Department Index

Audit Office - Elms House. Picture 1950


Internal Audit Office

The work of the Internal Audit Office consisted in the main of inspecting the financial work carried out by other company offices, the purpose being to safeguard the company against the effects of inaccurate financial recording, deliberate or otherwise. The office was quite separate from the official audit of the company's Annual Accounts which, in accordance with company law, was carried out each year by an independent firm of auditors. The Internal Audit Office's work was a continuing process so that any inaccuracies could be identified and correct at an early stage than would otherwise be the case.

It was not possible to ensure 100 per cent accuracy in every clerical operation (before automation the task was awesome) but the inspections were designed to reveal any tendency to deviate from the high standard of accuracy that was expected of the clerical operations. However, there were some operations that did require 100 per cent correctness and to ensure this, the only way to prove it was to check every item/entry.
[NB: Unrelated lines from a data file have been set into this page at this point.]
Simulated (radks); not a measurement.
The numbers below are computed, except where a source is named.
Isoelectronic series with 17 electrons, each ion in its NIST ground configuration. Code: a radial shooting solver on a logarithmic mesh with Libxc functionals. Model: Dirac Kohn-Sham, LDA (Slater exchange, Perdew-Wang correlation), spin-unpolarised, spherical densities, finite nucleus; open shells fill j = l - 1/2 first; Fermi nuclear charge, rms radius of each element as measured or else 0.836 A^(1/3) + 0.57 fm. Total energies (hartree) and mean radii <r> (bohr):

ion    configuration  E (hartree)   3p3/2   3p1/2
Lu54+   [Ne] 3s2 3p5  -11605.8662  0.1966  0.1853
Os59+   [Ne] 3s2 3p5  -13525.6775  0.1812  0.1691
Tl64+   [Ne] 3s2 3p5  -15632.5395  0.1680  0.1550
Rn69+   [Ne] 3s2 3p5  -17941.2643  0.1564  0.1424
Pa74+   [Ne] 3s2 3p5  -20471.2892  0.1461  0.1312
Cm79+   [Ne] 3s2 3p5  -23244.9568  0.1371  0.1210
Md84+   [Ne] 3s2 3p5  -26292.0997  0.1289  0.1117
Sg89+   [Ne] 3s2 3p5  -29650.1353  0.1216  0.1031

Despite the general impression that internal auditors were just there to find fault, criticise and report mistakes, their real purpose was rather to provide assurance that all was well, both with the methods in use and the way in which they were carried out. On the other hand the Internal Audit Office would have failed in their duty had they not acted on any deficiencies uncovered.

Until about 1950 the Internal Audit Office inspection service was restricted to those records having a direct bearing on the company's financial position, and which therefore formed an integral part of the Company Accounts. Some of the more important records which were later taken on were those records concerned with: payments for goods; service and wages; cash and credit sales; stock and work in progress; and equipment such as machinery and motor vehicles. Just after the Second World War it was decided to extend the inspection service to the costing, statistical and departmental accounting records maintained by various cost offices for the Management. Department Accounts were varied and complex having been developed over many years and it took some time for the Audit Office to fully comprehend all the differing processes. Their responsibilities also extended to inspections of the subsidiary company accounts some of whom were located outside of Cadby Hall in other parts of the country and periodic visits were made to these accounting centres. Apart from the routine examination of the clerical procedures the Audit Office also carried out special investigations which might have been requested by managers. One of their main tasks was the reconciling of the Company's Cash Book records of its transactions through the bank with the bank's own records as shown in the Pass Book. This did require 100 per cent comparison of the innumerable entries in both sets of records. Of course when computers began to take over many of the clerical procedures the inspection tasks became less onerous but nevertheless, computers brought in their own problems.

The Audit Office also collaborated with the Systems Research and Clerical Staff Offices in a special kind of inspection called a Group Review. The idea of this was to take a group in one or other of the offices and by careful study try to find out in what way, if at all, that group may be assisted to do its work more efficiently. These types of review were not always welcomed by the departments to which they were addressed but the overall intention was one of efficiency.

As the operating companies became more independent the Audit Office continued their inspections and were very much involved with the consolidation of the accounts. As computerisation of the company's financial and business activities became more widespread it became more difficult for auditors to follow through individual transactions and they had to develop new skills. John Simmons, however, who is the acknowledged pioneer of the Lyons clerical procedures and also the driving force behind computerisation in Lyons, ensured that the early computer programmes were designed to be self accounting. The tricks he had learned from the clerical operations were transferred to automation and Lyons' early computer programmes were well advanced on those of other companies. His vision was to bring together, by use of computers, all the company's accounts which he called the Master Plan. Sadly circumstances prevented this from coming to fruition.